3.1 Evaluation metrics

We use the Matthews Correlation Coefficient (MCC, also known as Yule’s phi), Bookmakers Informedness (BM, also known as Youden’s J statistic) and Tanimoto (also known as Jaccard Index) as measures of quality for the binary classifiers (Matthews, 1975; Powers, 2003; Tanimoto, 1958). MCC and BM have advantages and disadvantages (Chicco ; Zhu, 2020), so we argue it is reasonable to report both. Both measures return values between –1 and + 1, and equal zero for a random classifier. Since we have a multi-label classification problem, we have to average across all MCC and BM values for each single label. Some labels may have a very small number of positive examples or even no positive examples at all. For the latter, neither MCC nor BM is defined. We group all labels with less than 10 positive examples together, sum up the entries in their confusion matrices, and compute a single MCC and BM for them; this strategy is called micro averaging. The Tanimoto is not a measure for the prediction quality of each label, but for the prediction quality of all labels for a single compound.

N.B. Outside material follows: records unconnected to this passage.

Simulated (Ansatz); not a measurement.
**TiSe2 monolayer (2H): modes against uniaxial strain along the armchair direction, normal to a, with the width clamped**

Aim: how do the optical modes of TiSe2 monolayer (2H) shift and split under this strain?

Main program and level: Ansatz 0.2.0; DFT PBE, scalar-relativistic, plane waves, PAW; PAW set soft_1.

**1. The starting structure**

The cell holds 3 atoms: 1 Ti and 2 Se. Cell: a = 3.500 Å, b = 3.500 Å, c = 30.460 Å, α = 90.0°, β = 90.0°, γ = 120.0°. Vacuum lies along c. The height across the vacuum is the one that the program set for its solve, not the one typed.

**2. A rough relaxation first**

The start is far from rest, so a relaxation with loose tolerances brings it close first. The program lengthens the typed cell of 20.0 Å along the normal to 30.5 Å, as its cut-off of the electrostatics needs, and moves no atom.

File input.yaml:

3.2 Hyperparameter estimation

The C parameter of the kernel SVM is trained within a nested cross-validation, as it is implemented in CSI:FingerID. The DNNs, however, have much more hyperparameters. For the deep kernel and the spectrum DNN, we evaluated several hyperparameter combinations on the validation set and decided for the hyperparameters that yield the best mean MCC; see Table 1. We found that dropout with a high-dropout rate works better than independent-component layers or batch normalization. Furthermore, increasing the size of the last hidden layer improves the mean MCC, while increasing the size of the first hidden layer is not beneficial. Adding more layers resulted in a degradation of the prediction performance: We trained a deep kernel with 2500, 1500 and 6000 neurons in each hidden layer. Such a network with three hidden layers has a similar number of parameters as the two hidden layer network with 2500 and 8000 neurons in each layer. However, the deep kernel with three hidden layers performed substantial worse with an MCC of 0.5641, compared to an MCC of 0.5909 for the best deep kernel with two hidden layers. The MCC dropped to 0.5164 after adding another intermediate hidden layer with 1500 neurons.

Table 1.

Mean Matthews Correlation Coefficient (MCC) for different hyperparameter combinations on the validation set

First hidden layer	2500				5000	2500
Second hidden layer	4000				4000	8000
Dropout rate	0%	50%	33%	50%	50%	50%
Batch normalization	Yes	Yes	No
Mean MCC	0.5642	0.5856	0.5861	0.5899	0.5883	0.5909

Note: The first two columns describe the number of neurons in the first and second hidden layer. When batch normalization and dropout are applied together, batch normalization happens before the dropout as described in Chen . The bold font indicates the highest value in a row.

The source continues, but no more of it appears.